Signposts On The Roadmap Out To 10 Tb/sec Ethernet
September 8, 2017 Timothy Prickett Morgan
The world of Ethernet switching and routing used to be more predictable than just about any other part of the datacenter, but for the past decade the old adage – ten times the bandwidth for three times the cost – has not held. While 100 Gb/sec Ethernet was launched in 2010 and saw a fair amount of uptake amongst telecom suppliers for their backbones, the hyperscalers decided, quite correctly, that 100 Gb/sec Ethernet was too expensive and opted for 40 Gb/sec instead.
Now, we are sitting on the cusp of the real 100 Gb/sec Ethernet rollout among hyperscalers and enterprise datacenters, which John D’Ambrosia, chairman of the Ethernet Alliance trade group, says “will be the largest rollout that we have ever seen,” and that is true for a bunch of reasons. For one thing, the cost of 100 Gb/sec Ethernet switches, which often include routing functions and therefore allow standardization of iron across switching and routing workloads, is coming down fast as new ASICs enter the field based on the 25G signaling standard that the hyperscalers (primarily Microsoft and Google) rammed down the IEEE’s throat a few years back for the good of the entire industry. For another thing, there are machine learning and IoT workloads that are dependent on gathering up immense amounts of telemetry from every device known to man, from blenders to cars, and chewing on it back in the datacenter for insight, and that is putting bandwidth pressure on networks. And then, of course, there is the ever-embiggening media files that we use in our business and personal lives, the increasing cross connection between people, the increasing distributed nature of applications, and the increasing population of the world.

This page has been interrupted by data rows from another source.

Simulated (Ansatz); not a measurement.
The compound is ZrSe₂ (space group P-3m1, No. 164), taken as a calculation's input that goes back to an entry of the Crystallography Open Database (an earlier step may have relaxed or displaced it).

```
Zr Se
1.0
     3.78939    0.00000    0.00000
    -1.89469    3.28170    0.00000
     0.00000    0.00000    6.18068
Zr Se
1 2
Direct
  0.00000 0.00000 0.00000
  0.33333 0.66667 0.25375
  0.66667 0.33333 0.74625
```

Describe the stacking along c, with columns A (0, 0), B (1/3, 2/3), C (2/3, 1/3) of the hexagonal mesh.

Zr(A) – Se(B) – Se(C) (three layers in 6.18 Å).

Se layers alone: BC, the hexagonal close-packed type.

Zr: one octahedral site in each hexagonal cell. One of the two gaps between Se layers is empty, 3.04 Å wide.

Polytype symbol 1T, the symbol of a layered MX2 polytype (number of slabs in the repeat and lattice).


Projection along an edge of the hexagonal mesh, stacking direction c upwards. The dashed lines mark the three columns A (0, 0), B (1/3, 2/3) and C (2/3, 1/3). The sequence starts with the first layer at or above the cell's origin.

There are no surprises, then, that with 100 Gb/sec Ethernet now at an affordable price, seven years since it entered the field, it is finally ready to take off. It is beyond overdue, based on the pressure from compute and storage, which has been growing capacity faster than networking bandwidth rates in the past decade.
Gigabit Ethernet came out in 1998, running at the blazing speed of 1 Gb/sec then, when the hyperscalers were not anywhere near the technology giants they are today. The 10 Gb/sec Ethernet standard came out in 2002, and it ramped pretty quickly in the datacenter and then down into other use cases, but the jump to 100 Gb/sec did not take the typical three to four years. That is because it 25 Gb/sec lane signaling was not developed and vendors instead decided to gang up the 10 Gb/sec lanes used in the intermittent 40 Gb/sec Ethernet standard, which was really done to give hyperscalers a stopgap on the way to 100 Gb/sec. The telcos did not mind paying the price, because they can pass it on to us in our exorbitant phone and data plan bills. Those providing essentially free services at a massive scale cannot afford to do this. Hence the 25G Ethernet standard in 2014, which has led not only to 25 Gb/sec, 50 Gb/sec, and 100 Gb/sec switching and sometimes routing, but also these speeds at a port density and price point that hyperscalers demand and that enterprises, lagging a few years behind, will be able to leverage.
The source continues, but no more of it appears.